Wednesday, 4 August 1999

E.L. Doctorow: Ragtime (1974)

Edition: Picador, 1985

Ragtime is about the true nature of the United States. Doctorow chooses an important time in the development of the modern USA (the 1900s), chooses some emblematic real people (Harry Houdini and Henry Ford, among others), adds some fictional characters, and uses them to say what he wants to about the basis of American society. His account is not comfortable to read; a major part of what he has to say is related to injustice. Thus we see the ordeals faced by immigrants, the oppression of the working class, and discrimination and racism.

At the centre of all this is the Family, consisting entirely of nameless individuals (Father, Mother's Younger Brother, and so on). The writing style, which seems to me deliberately naïve, gives the impression of a world built of simple building blocks. It is like one of those paintings where everyday scenes are depicted in a small number of fairly bright colours, a sort of cartoon world.

I don't know enough of the history of American civil rights to even have an idea whether some of the characters are historical or imaginary - Coalhouse Walker, the black musician who undertakes a campaign of violent revenge on those who have humiliated him; Nateh, the Jewish immigrant artist; Emma Goldman the agitator. Real or not, they all assume symbolic qualities, representing all those like them, just as Ford and J.P. Morgan represent capitalists and Houdini represents entertainers. In a similar way, the family without names seems to represent the generic American family, the mainstay of the "American Dream".

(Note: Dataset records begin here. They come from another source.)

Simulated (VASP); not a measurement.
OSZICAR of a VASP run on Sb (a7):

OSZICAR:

It is with this simplified version of reality that Doctorow sets out to depict the USA. The title gives us another way to look at the US which fits in with Doctorow's themes, though this is never emphasised in the actual body of the novel: through ragtime. This music became popular at the time in which the book is set, and was one of the earliest expressions of the consciousness of the opressed which genuinely transcended boundaries of race and class. (That is why Coalhouse is so upset when asked to play some "coon music", for that is a form of music derived from black culture which has been made acceptable - by being emasculated - and which is played by white musicians in blackface.)